26 Jun Session IPA Is Taking Over Summer Beer
PORTLAND, Ore. (TheStreet) — How do beer lovers know when the IPA has gone mainstream? When experimental craft brewer Stone and big-beer mainstay Anheuser-Busch InBev (BUD_)each release a low-alcohol IPA in the same year.
Welcome to the summer of the session IPA: When India Pale Ale’s bitterness and aroma are as strong as ever, but its alcoholic punch softens a bit. Anheuser-Busch InBev’s Goose Island craft subsidiary announced its Endless IPA Session Ale earlier this year and released it in April. At 5% alcohol by volume and 35 international bitterness units, it’s every bit the lightweight it’s meant to be, but its citrusy amarillo hops still get the aroma and bitterness across. Stone, meanwhile, launched its Go-To IPA that’s even less potent at 4.5% ABV, but incredibly bitter at 65 IBUs thanks to a late, plentiful addition of hops.

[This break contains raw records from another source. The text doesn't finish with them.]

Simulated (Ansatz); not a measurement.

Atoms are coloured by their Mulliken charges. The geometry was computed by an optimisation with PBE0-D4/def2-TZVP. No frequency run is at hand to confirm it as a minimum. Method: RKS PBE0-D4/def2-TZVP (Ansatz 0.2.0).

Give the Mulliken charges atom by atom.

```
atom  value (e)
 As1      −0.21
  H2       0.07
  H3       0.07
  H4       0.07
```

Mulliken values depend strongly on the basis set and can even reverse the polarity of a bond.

Why would two companies sitting on opposite ends of the beer industry spectrum embrace the same idea at the same time? Because mellow IPA is meeting braver U.S. beer drinkers where they’re at right now — and neither lager-loving big brewers or high-alcohol craft brewers can afford to ignore it.
Market research firm Symphony IRI saw a 36% spike in IPA sales at off-premise locations (bottle shops, supermarkets, Target (TGT_), Walmart (WMT_)) during the first half of last year. Meanwhile, sales of IPAs jumped 39% in 2012 and made up 18% of all craft beer sales — jumping ahead of seasonal offerings as the overall top-selling craft beer style. In five of the last seven years, the top-selling new craft beer brand has been an IPA. In 2012, four of the Top 10 new beer offerings were IPA — including Boston Beer Company’s (SAM_) Samuel Adams Whitewater IPA and A-B’s Shock Top Wheat IPA.
Big brewers still hold roughly 74% of the overall beer market, but have watched craft beer gainshare and flagship brands like Budweiser, Bud Light and Miller Lite lose ground as drinkers seek more complex styles. That’s lead bigger brewers to try their hands at wheat beers like Shock Topand more experimental styles like the MolsonCoors/SABMiller-owned Leinenkugel’s Summer Shandy.
Craft brewers, meanwhile, have watched drinkers gravitate to those styles and have begun dabbling in more accessible styles themselves. That means cans, lower alcohol and tweaking their all-powerful IPA to draw in new drinkers. Kurt Widmer, whose Widmer Brothers brewery just released a year-round IPA called Upheaval, but has been dabbling with a session IPA, says it’s just about giving drinkers what they want.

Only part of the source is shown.